Add support for trusted non-cluster members

masnax · March 9, 2024, 3:25am

Project	microcluster
Status	In Review
Author	@masnax
Internal ID	LX071

Abstract

This adds the concept of cluster roles to a microcluster. A role can be one of cluster or non-cluster, and will determine whether a microcluster daemon will join the dqlite cluster, or simply serve the microcluster public REST API (/cluster/1.0 and /1.0).

Rationale

Both the database and API of microcluster are highly extensible, but both are necessarily required to be set up on each node of the cluster. To facilitate large-scale deployments of up to 500+ systems without the added overhead on dqlite, microcluster should be able to serve only the REST API on a node, without necessarily including it in the dqlite cluster. The dqlite cluster can continue to keep a record of these nodes for establishing and revoking trust.

The dqlite database allows for direct database actions by any node, and keeps the nodes’ internal states that are dependent on the database in-sync. In many cases database actions are not necessary on every node after it joins the cluster, as it may simply serve another service with a custom REST API on top. On these nodes, we can just serve the REST API, with the option to later promote the node to join dqlite.

Specification

Design

When a node joins an existing microcluster, it serves the REST API with the given API extensions, and joins the dqlite cluster. We can introduce the concept of role to determine whether it should be included in the dqlite cluster. This can be included in the local truststore yamls, as one of:

cluster for a node that should join dqlite, and be considered a dqlite cluster member
non-cluster for a node does not set up dqlite and is not considered a dqlite cluster member, but is trusted to communicate with the cluster over the REST API.

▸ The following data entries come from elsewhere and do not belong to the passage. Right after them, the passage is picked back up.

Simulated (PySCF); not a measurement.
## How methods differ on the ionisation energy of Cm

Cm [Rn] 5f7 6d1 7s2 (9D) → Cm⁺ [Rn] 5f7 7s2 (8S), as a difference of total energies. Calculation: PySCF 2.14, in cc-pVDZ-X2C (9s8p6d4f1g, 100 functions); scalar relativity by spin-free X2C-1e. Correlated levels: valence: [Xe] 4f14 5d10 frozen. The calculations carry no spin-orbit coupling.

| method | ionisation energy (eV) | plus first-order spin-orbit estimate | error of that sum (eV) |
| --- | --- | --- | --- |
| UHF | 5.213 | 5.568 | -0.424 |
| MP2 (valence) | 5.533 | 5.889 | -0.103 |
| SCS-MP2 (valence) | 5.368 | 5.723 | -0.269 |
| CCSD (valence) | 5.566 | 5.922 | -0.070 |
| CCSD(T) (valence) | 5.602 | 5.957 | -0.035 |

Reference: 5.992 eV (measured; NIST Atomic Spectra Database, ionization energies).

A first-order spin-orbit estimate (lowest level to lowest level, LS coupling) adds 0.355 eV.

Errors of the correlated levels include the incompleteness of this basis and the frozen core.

A microcluster establishes trust with cluster members by recording information about them locally in the state directory under /state/truststore/node01.yaml. We can add a role like so:

name: node01
address: 127.0.0.1:9000
role: cluster     # or non-cluster
certificate: |
  ...

Interface

state.Remotes() --> state.Remotes(trust.Role):
- Updates this function to take a trust.Role as an argument for returning a set of cluster members with the particular role of trust.Cluster or trust.NonCluster.
microcluster.IssueToken(string) --> microcluster.IssueToken(string, bool)
- Updates this function to take a boolean value for whether the node should be considered a non-cluster member, in addition to the node name to issue the token for. When the token is used by the node to join the cluster, the cluster will detect that the token is authorized for a particular role, and set the node up accordingly.
client.UpgradeClusterMember(ctx, types.ClusterMemberUpgrade)
- Upgrades the non-cluster member with the given args to cluster member. Any node, whether cluster or non-cluster can request a non-cluster node to upgrade, including itself.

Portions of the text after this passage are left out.